Tuesday, June 19, 2007

Counties of England

Yesterday when I was supposed to be having a nap (don't ask) I read The Railway Accident, Edward Upward's surrealist short story about, well, a railway accident, but also about England as refracted through a certain milieu, one which now seems both very distant and awfully familiar.

It is extremely funny; it you haven't read it, do: it's only 40 or so pages.

And then today I was reading Mick Imlah's collection Birthmarks. Lots to say on this topic, not least how the more I read of certain young turks of the 70s and 80s (e.g. Imlah, Tom Paulin, Michael Hofmann, Craig Raine), the more I become aware of a definite style - cool, ironic, prosaic, funny - which is now something of a spent force, for good or ill. What I like about it is the way in which these poets, like Upward, manage to speak with both humour and incisiveness about a social topic (England, Ireland, a landscape, a city, a cultural and social set) without quite being just satirical. Take, for instance, Imlah's 'The Counties of England', whose sections cannot really be quoted effectively in part, but which manage to sketch their subjects with a cartoon humour reminiscent of Hogarth.
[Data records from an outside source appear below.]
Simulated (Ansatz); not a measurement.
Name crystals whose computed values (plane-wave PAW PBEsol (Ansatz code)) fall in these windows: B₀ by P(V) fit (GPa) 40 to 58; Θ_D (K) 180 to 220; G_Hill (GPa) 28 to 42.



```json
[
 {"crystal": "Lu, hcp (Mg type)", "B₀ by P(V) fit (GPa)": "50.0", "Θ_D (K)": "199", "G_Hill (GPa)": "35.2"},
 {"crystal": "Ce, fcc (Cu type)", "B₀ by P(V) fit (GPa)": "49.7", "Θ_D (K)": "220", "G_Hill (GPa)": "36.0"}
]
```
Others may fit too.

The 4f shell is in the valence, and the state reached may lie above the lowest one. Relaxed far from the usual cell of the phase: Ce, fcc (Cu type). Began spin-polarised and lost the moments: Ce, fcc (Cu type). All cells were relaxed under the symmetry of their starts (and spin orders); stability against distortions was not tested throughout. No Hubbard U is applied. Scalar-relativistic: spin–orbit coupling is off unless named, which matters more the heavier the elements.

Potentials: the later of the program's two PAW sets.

Blogger Ben Wilkinson said...

I've been meaning to get a hold of Mick Imlah's first (and only?) collection for ages, having looked at many of the New Generation poets in my undergrad dissertation. Thanks for reminding me of it; I just found a second hand copy (unsurprisingly, no first ones left) on Amazon for 35p. Can't be bad.

12:25 AM  
Blogger Tony Williams said...

Hi Ben
Yeah, my copy came from Oxfam at the stiffer price of £1.49. I don't know whether it to laugh or cry at getting good poetry by living writers for such a pittance.

It strikes me that, Paulin apart, none of the poets in that little group I mentioned have been exactly prolific. Not sure there are any comclusions to be drawn from that, but there you go.